Suppose we have a continuous map $f: X \to X$ such that $f_*: H_n(X) \to H_n(X)$ is the identity for all $n$. Is it true that in this case $f^*$ will be the identity on $H^n(X; G)$ for all $n$ and $G$? Does it hold when we additionally assume that $f$ is a homotopy equivalence?
Note that the first idea to simply use the naturality from the universal coefficient theorem does not work: Take for example the exact sequence
$$0 \to \mathbb{Z}_2 \to \mathbb{Z}_2 \oplus \mathbb{Z} \to \mathbb{Z} \to 0$$
if we choose $g: \mathbb{Z}_2 \oplus \mathbb{Z} \to \mathbb{Z}_2 \oplus \mathbb{Z}$ to send $(0, 1) \mapsto (1, 1)$, we can build a short commutative ladder with the identity on the left and right sides and $g$ in the middle. (The 5-lemma only implies that $g$ has to be an isomorphism.)
As a second, similar question suppose we have another map $g: Y \to Y$ that also induces the identity on homology. Will $(f \times g)_*$ be the identity on $H_n(X \times Y)$? Does the naturality from the Künneth formula help with this? (Of course similarly, what about cohomology?)

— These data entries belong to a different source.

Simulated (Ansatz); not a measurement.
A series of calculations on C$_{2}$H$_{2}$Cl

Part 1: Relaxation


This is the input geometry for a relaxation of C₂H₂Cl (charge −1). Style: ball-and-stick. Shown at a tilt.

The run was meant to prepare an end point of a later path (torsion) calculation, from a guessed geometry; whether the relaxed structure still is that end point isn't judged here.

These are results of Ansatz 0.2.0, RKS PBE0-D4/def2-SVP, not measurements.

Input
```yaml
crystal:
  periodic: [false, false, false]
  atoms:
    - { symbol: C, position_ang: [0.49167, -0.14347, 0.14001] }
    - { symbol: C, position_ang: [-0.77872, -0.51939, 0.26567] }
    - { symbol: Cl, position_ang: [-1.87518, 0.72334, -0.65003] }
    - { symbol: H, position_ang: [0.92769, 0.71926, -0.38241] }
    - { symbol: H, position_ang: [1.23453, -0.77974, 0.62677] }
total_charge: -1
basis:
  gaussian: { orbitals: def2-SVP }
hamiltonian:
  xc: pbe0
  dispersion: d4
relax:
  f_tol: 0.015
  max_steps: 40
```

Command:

To provide a bit of context: I encountered this problem in reading Spanier's chapter on the Serre spectral sequence. The setting is as follows. We suppose that $p: E \to B$ is a fibration, $b_0 \in B$ and $F = p^{-1}(b_0)$. He calls $p$ orientable if for any loop $\gamma$ at $b_0$ in $B$ the associated homotopy equivalence of fibers $f: F \to F$ the induced map on homology $f_*$ is the identity. This is used to derive theorem 9.2.13. However, for the various analogues needed in section 9.4 the above statements seem necessary to me. I think there is no remark about using field coefficients or something like that.
Best Answer
Let $X=S^3\vee\Sigma\mathbb{RP}^2$ and consider the following map $f:X\to X$. On the $S^3$ summand, $f$ is the identity. On the $\Sigma\mathbb{RP}^2$ summand, $f$ is the composition of the pinch map $\Sigma\mathbb{RP}^2\to \Sigma\mathbb{RP}^2\vee \Sigma\mathbb{RP}^2$ with the map $\Sigma\mathbb{RP}^2\vee \Sigma\mathbb{RP}^2\to S^3\vee\Sigma\mathbb{RP}^2$ which is the identity on the second summand and on the first summand is the map $\Sigma\mathbb{RP}^2\to S^3$ that collapses the $2$-skeleton to a point.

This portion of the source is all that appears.